Sketch of a new English orthography

Everyone knows that English spelling is a mess, but it’s one of those things that most people just accept as locked in, like the similarly irrational QWERTY keyboard. Because the English language has largely functioned by accumulating bits and pieces of other languages, its orthography is a bricolage of different orthographies and its speakers need to have at least an intuitive understanding of many words’ origins in order to pronounce or spell them correctly. It’s so bad that Thorsten Veblen wrote about its use for identifying people with and without the privilege of leisure time in which to learn its arcane rules.

The position of English speakers is analogous to the situation of the Korean people in the 15th century. Despite probably being an Altaic language, Korean was written with Chinese characters largely repurposed for their phonetic qualities. This made for an awkward fit, and was a substantial barrier to wider literacy. King Sejong commissioned the creation of the Hangul alphabet, which was custom made for the Korean language and is probably one of the cleverest writing systems ever developed. Each character represents a syllable and can contain a vowel alone, a consonant plus a vowel, or a consonant plus a vowel and another consonant. Given a list of Romanized Korean words and their equivalent in Hangul, a motivated 외국인 (phonetically “way-kook-in”, meaning foreigner) can learn to pronounce Korean words in under an hour. This is how I learned it when I was an English teacher in Incheon, with a list of my students’ names as my Rosetta Stone.

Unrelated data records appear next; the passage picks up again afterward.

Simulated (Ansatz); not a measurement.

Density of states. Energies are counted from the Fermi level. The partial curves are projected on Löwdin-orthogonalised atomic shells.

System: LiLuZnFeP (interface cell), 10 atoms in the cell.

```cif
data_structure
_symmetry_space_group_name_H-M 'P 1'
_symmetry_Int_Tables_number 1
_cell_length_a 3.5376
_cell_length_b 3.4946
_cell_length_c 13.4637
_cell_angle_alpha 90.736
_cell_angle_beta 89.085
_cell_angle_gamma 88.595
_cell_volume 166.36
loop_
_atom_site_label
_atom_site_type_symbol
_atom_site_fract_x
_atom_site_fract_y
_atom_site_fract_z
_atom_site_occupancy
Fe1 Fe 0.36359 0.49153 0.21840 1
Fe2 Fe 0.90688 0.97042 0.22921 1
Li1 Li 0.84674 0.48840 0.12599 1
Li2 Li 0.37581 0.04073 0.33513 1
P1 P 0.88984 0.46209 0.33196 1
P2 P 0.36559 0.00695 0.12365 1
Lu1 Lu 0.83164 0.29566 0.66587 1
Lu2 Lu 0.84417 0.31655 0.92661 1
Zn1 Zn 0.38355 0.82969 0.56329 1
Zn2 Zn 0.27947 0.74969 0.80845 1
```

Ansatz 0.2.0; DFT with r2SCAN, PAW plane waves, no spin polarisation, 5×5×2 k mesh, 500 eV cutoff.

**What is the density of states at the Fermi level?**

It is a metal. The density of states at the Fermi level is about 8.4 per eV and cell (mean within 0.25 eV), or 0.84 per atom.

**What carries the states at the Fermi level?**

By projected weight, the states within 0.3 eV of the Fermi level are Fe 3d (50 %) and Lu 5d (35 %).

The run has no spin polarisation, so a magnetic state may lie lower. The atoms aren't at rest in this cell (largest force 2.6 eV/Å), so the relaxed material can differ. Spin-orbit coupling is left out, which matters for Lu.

There have been similar efforts in English. The simplified spelling movement of the early 20th century got a few u’s expelled from American dictionary entries for words like color, but had ultimately settled into accepting the standard Latin alphabet. Maybe it was that alphabet’s fundamental contradictions with spoken English that ultimately meant simplified spelling never had the kind of influence its very influential supporters imagined.

Subsequent reformers tried to develop custom scripts for English. One was Unifon, which used a modified, all-caps version of the Latin alphabet as its basis, and added in specialized glyphs. Whether intentional or not, I see the ambiguity around the pronunciation of this alphabet’s name as a sly commentary on English spelling — is it “YOO-ni-FAHN” or “YOO-ni-FOHN”? Looking at the alphabet itself, though, it should be obvious that it wasn’t intended to be hand-written but instead to be printed. Shavian took up the mantle as a script designed for the English language that was meant to be both phonetically unambiguous and written by hand.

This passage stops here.